The Friendliest Mugging of All Time

Photo by Towfiqu barbhuiya: https://www.pexels.com/photo/person-holding-an-empty-wallet-8515596/

It’s been a while since I’ve treated this blog as a blog, just writing random stuff every now and then and expecting people to care. I’m a little out of practice. I remember when starting a blog felt like something important, like a record of your life and thoughts. Ah, sweet innocence. The rise of social media made blogs more or less optional, and I’ve used mine as an ersatz novel publishing platform for some time now. But it’s kind of refreshing to just yammer on about stuff.
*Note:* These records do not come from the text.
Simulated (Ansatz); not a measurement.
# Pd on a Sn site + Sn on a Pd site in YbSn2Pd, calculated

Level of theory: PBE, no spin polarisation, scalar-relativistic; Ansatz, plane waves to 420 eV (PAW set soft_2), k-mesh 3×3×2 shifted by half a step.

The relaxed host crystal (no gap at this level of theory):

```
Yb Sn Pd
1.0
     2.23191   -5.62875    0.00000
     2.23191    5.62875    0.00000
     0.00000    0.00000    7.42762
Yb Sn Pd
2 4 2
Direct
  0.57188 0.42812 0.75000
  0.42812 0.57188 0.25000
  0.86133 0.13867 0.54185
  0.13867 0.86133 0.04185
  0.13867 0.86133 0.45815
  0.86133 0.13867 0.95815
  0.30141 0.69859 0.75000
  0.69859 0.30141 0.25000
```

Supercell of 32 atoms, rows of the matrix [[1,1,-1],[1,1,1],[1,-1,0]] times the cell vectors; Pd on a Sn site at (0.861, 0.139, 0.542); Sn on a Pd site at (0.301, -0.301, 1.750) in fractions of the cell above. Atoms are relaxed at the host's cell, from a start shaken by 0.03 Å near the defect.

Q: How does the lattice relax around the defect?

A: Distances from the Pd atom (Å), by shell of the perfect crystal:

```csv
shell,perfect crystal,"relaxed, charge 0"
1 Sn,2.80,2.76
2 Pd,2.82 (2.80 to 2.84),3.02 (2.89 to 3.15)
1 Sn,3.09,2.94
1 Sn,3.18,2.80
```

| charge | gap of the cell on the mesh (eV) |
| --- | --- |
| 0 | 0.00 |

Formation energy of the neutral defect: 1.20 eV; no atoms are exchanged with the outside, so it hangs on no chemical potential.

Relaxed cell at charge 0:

I grew up in the Heights neighborhood of Jersey City, on cliffs overlooking Hoboken and with New York City visible across the Hudson River. As a largely free-range kid in the 1970s and 1980s I had a pretty fun time rambling around. Jersey City was (and is) a sprawling, multi-ethnic city of a few hundred thousand people, is firmly in the grip of the Democratic political machine, and offered me a very cliche old-school childhood experience filled with stickball, games of Manhunt, and the occasional mugging.

Oh yeah, the crimes. While most of my childhood was pretty calm and peaceful, our house did get robbed once, and I was personally mugged three times as a kid. Once two dudes simply knocked me off a brand-new Huffy dirtbike and zoomed off on it, which happened so fast I still believe magic may have been involved. But the most memorable mugging I ever experienced was also the nicest.

Do Crimes, Be Polite

My friend Mingus (not his real name) and I hopped on a bus one day, intending to head to the mall for an afternoon of hijinks, but we got on the bus going the wrong way, and soon found ourselves traveling into an area of Jersey City we weren’t familiar with, the sort of area that would have felt like we’d stepped into an episode of The Wire if that show weren’t 20 years in the future. We panicked a little bit and hopped off the bus before we got any further towards, well, we didn’t know where we were headed. Canada? It wasn’t impossible, so we hopped off and started walking back towards the familiar.

A group of older kids soon fell in with us, walking along. They were friendly. They offered us cigarettes and beer (this was a simpler time), they asked us where we were headed and offered to give us directions. And then they shoved us up against a convenient wall and began going through our pockets.

I remember the Velcro wallets we had. Those were, for some reason, all the rage back then, these fabric wallets that folded into thirds and closed with a Velcro strip. Mine was camouflage and quite badass. And I remember hearing both of our wallets being opened, and then there was some giggling.

The kids helped us up. One of them handed my wallet back, holding the single dollar bill it had contained and grinning. “Y’all got lucky,” he said. “One fucking dollar.”

They were amused. They literally dusted us off and pointed us in the general direction of civilization, and let us walk away without further trouble. I remember being in a daze, of sorts: On some level I knew I’d just experienced a semi-violent crime. On another level, I felt like I could be friends with those kids. I think if they’d kept us around for five more minutes Stockholm Syndrome would have set in and I would have been willing to murder someone to join their gang.

I’ve always been an easy recruit.

Instead, we shambled back to the Jersey City we knew and made a collect call and my mother came and got us. She wasn’t particularly concerned about the mugging, which she suspected was a ruse to cover some transgression we’d committed (in the grand scheme of things, she could be forgiven for assuming as much, as I got into a lot of shameful shenanigans and had certainly invented quite a number of ruses to cover them up in my time).

Mingus and I never spoke about the incident. I mourned the dollar for a while; in my 1980 Kids’ economy that was a lot of money, earmarked for baseball cards and video games. Then I forgot about it all, though I still have an alarming tendency to assume anyone holding me at knifepoint is probably a lot of fun to hang out with.